Since exams can be a real “bear,” we recommend following these 9 steps to ease exam tension: 

1. Keep files up-to-date and organized

This includes appraisals, guarantor information, and financial statements dated within the parameters established in your financial institution’s policies and procedures.

2. Review your risk ratings

Review and update your risk ratings regularly to ensure changes in loan or borrowing conditions are reflected appropriately. Risk rating software may prove especially helpful for this process.

3. Review your ALLL process

Ensure loss rates and qualitative factors are up to date and that current weights reflect current risk conditions.

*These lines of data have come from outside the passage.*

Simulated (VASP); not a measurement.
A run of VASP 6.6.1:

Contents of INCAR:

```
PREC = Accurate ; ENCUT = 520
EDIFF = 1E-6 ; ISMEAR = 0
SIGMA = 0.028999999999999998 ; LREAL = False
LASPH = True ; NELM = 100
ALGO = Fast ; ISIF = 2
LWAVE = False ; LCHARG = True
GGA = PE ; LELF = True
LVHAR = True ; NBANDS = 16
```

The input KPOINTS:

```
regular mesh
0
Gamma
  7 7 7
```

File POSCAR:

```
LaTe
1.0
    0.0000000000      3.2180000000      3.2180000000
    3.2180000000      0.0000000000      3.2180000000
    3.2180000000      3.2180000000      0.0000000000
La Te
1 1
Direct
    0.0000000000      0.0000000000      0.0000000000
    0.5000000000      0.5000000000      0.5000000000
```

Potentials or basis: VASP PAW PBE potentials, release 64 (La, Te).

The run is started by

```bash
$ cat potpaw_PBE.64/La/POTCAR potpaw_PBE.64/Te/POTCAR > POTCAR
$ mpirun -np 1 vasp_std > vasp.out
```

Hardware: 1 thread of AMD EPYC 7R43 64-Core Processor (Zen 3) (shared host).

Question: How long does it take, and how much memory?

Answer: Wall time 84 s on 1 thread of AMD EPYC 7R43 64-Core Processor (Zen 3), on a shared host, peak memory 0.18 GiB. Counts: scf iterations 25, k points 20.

4. Keep the board informed

A financial institution’s board should:
-Be cognizant of all problem areas in a portfolio
-Be involved in loan workouts
-Have action plans for all problem loans updated during a quarterly review

5. Know your guarantor

Loan guarantors are often forgotten as potentially viable sources of loan recovery. It’s important you are well informed about loan guarantors since they act as a safety net on loans.

6. Take time to inspect common problem areas

Both loan participations and mergers and acquisitions tend to be problem areas during examinations. Be sure to have up-to-date information in these areas as well as a good assessment of their risk effects on the portfolio.

7. Be honest during the process

If you aren’t completely honest, the examiner will be left wondering what else you are hiding. This will only lead to more headaches down the road.

8. Emotion does not win arguments, facts do

During an examination, the examiners are looking for cold, hard facts. They need to first and foremost see documentation on your process and methodologies.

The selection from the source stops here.